Aran sweaters originated in the Aran Islands, off the west coast of Ireland, where they are still made. The intricate patterns were not written down, but were passed from generation to generation, differing from family to family, with stitches inspired by rope and fishing tackle found on the beach. But the purpose of this knitted family fingerprint was more than decorative - when a fisherman drowned out at sea, the only way of identifying him might be by his sweater.
Strange then, that aran has been chosen as the basis for an haute couture gown of chenille, ribbon, wool and golden yarn and white gold silk by Christian Lacroix. Lacroix has paid tribute to the humble seafaring aran and given it a grandeur it has never known before. The price, presumably sky-high, is a secret except to customers.

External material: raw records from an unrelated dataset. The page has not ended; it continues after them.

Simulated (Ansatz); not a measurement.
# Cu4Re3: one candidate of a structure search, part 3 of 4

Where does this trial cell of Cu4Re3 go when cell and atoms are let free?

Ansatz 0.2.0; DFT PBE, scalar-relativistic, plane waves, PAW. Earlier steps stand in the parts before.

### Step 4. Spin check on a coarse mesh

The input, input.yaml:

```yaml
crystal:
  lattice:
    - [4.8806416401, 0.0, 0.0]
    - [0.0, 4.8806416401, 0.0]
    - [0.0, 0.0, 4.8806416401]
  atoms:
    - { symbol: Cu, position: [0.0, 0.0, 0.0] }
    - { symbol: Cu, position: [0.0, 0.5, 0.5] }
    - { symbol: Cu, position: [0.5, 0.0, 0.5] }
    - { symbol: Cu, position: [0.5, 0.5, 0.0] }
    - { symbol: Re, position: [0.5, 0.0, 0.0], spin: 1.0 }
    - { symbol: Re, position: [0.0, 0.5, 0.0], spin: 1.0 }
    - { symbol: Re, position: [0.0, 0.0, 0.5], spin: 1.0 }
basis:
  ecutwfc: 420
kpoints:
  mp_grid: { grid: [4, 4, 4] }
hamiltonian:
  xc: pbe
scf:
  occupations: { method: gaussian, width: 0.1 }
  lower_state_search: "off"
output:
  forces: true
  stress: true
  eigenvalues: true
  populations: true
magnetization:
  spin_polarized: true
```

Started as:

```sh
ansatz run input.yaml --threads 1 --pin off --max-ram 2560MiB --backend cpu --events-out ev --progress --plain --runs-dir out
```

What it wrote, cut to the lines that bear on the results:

Lacroix is not the only designer with fancy ideas for aran. The French couture house Rochas has embroidered it with sparkly diamante. The result sells at the unworldly price of pounds 1,400.
The British Designer of the Year, John Rocha - who is based in Dublin - has an affinity with all things Celtic. 'I like Celtic traditions,' he says. 'I have tried to make aran contemporary in shape, but have kept its traditional stitches and wool so as not to lose its context.'
Aran jumpers should perhaps be sold with the message: an aran is for life, not just for Christmas. Sarah Ratty, of the Conscious Earthwear design label, makes good use of abandoned Oxfam- reject aran sweaters. These she cuts up, overlocks and then sews into coats, jumpers, hats and skirts. Affluent followers of fashion might opt for the Lacroix. Meanwhile, for the fashionable fisherman, a Conscious Earthwear aran knit hat sells for pounds 32.